Tuesday, December 3, 2024

About what I expected today

 With the spicy boss.  

One thing I've been thinking about: a couple of people have told me I'm funny, lately, and others genuinely laugh when we're talking.  

I know I use humor as a coping technique.  Ron was always very derogatory about my people skills, and humor in particular.  

I have been doing a lot of thinking this year.  

Monday, December 2, 2024

I'm surrounded by love

 Everywhere I look 


An example... my second ride to work every day.  He started out OK but has gotten very angry and drives like it - unpleasant to experience for an hour a day.  He curses out other cars and passengers.  Pretty much you'd say a lost cause, someone who's going to walk off the job one day, certainly not going to bid on the same route in January.  

Until she came along.  She stood up front and they had animated discussions for weeks.  It's very cute to watch.  Today he took it up a notch, when he got to her stop he put the bus in park (not something they generally do), opened the security door, stood up, embraced her, and gave her a big kiss before she got off.  

It made the romantic in me sigh.  Better than a Hallmark movie.  

I am a sucker for the grand romantic gesture.  One of the nicest things Ron ever did for me was sing me a love song in the foyer of our Walmart, with the greeter and customers looking on, some smiling, some laughing, one or two storming by shaking their heads.  

I try to focus MY romantic impulse into agape love; I'm making a gumbo to share with my friends, I did a Bible Handout.  

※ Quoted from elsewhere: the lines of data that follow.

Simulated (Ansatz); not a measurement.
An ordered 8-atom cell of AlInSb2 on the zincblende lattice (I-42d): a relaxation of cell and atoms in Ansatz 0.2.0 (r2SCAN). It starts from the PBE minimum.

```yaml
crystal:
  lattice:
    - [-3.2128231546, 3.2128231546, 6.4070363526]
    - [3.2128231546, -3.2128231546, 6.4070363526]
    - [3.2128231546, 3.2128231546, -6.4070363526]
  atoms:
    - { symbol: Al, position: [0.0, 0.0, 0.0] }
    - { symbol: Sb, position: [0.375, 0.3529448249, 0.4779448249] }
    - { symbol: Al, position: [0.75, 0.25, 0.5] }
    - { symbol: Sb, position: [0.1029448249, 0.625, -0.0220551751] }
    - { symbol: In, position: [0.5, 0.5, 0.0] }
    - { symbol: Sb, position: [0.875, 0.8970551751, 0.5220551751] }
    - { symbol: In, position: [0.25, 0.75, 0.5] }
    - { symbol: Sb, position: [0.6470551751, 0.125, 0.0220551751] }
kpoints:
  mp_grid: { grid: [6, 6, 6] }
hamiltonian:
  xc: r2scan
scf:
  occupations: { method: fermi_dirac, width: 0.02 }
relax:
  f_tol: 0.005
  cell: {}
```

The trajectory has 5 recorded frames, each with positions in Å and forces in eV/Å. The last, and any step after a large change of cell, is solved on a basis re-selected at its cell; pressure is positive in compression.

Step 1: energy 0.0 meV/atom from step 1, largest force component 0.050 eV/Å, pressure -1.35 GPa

That was an interesting discussion with Buddy today "What did you do for Thanksgiving?" "Oh I went to Acres Homes and did a Bible Handout".  "Oh yeah you said you were going to..."  

So I've got my gumbo simmering.  



I also finished my Christmas cell phone holder.  Last year (for reasons I can't share) my boss got very upset when she saw me in a Santa hat but this should be fine, besides you can't really see it under my vest unless I pull it out to look something up on my phone.  

I am cooking the rice, I did 2 cups dry.  The gumbo will have a lot of flavor so I didn't season the rice.  Besides gumbo is traditionally served with plain white rice.  I have a literal gallon of soup in that pot so I will have plenty to share.  

I sent Buddy a text, also one of my bosses who occasionally likes my food, plus I have a bus driver (gay), and two female co workers all down for a bowl of gumbo.  That should take care of most of it  

That's it for now!  



I want to try this

 I have most of the spices https://www.delish.com/cooking/a45877598/indian-butter-chickpeas-recipe/

Sunday, December 1, 2024

5:30 PM

 I dated very little.  

I had a "best friend" - a guy - when I was 11.  We talked on the phone a lot, lost touch, reconnected a few years later.  Talked some more.  We were both misfits - I am certain he also had FAS.  He was a good reader but had a lot of trouble writing and other tasks so he was in "special Ed".  That didn't matter to me.  

He wanted to be more than friends.  He took me to a dance at school - his Mom had him in dance classes so he was the best dancer in the room.  He was also very good looking.  But he was an oddball and was not saved so it didn't work out.  

I looked him up a few years after I got together with Ron and periodic check ins over the years showed a dramatic decline, that, last I heard, had him living on the streets.  He was also a pagan.  

When I was in high school they put me in classes for the "emotionally disturbed".  You can imagine what kind of group we were.  One of the guys in the class took a shine to me.  We went to the mall, talked a little, and he said that his voices liked me, too.  Voices?  Oh, yeah, he was schizophrenic and heard voices "all the time".  I was not ready to hear that at 15.  

I prayed about it and figured out a foolproof way to get out of the relationship.  He was a smoker.  So I made a big fuss about that and said he would have to quit smoking if he wanted to be with me.  He dumped me.  Thank God.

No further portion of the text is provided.